Part of the issue, I think, is that "no problem" has become such a reflex that users don't notice how often they say it, and in what context(s).

Listen to what happened to Ann Todaro when she got a prescription refilled recently at a CVS drugstore. Ann had tried to have it refilled over the phone but had run into bureaucratic sludge. So she tried her luck in person.

The clerk filled the prescription and handed it over. Ann thanked him for his help. "No problem," quoth he.

Ann said: "Well, actually, there is a problem. That's why I'm here."

The clerk said: "Well, you know what I mean. We'll take care of the problem and then there'll be no problem."

Ann said, "Okay."

The clerk said, "No problem."

Perhaps the wisest owls in this discussion were those who pointed out that it's about tone, not just about word choice.

Marcia May, of Damascus, observed that if "no problem" is delivered "reluctantly, caustically or sarcastically," the deliverer is really saying, "How dare you ask me that?" Otherwise, the phrase is innocuous, Marcia believes.

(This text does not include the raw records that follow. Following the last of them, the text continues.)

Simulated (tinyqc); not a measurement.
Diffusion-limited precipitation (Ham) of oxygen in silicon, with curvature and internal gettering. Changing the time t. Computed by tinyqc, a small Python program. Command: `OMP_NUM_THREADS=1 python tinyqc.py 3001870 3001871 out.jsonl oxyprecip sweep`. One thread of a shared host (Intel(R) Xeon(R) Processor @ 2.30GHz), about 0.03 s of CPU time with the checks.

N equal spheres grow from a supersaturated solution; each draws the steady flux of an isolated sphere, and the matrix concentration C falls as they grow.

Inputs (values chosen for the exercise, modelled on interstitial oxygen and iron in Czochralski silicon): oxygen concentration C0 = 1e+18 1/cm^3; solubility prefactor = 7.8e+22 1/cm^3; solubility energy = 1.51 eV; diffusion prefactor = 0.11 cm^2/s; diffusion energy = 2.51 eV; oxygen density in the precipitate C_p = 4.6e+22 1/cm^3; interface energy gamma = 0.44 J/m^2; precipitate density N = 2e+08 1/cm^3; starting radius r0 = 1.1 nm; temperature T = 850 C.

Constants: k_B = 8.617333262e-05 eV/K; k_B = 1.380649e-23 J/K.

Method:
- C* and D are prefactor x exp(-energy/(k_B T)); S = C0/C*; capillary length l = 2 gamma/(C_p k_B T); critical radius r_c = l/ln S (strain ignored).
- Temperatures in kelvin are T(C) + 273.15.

Andrew Williams recommended that I become a closer student of "body language and vocal modulations" when analyzing any one incidence of "no problem."

And an anonymous voice mailer said that "the British have this right, as usual.

"They don't say anything so pedestrian as `no problem.' They say, `No trouble at all.' But they run the last two words together so the phrase sounds like, `No trouble at tall.'

"How can you get mad at someone who says `no problem' so elegantly?"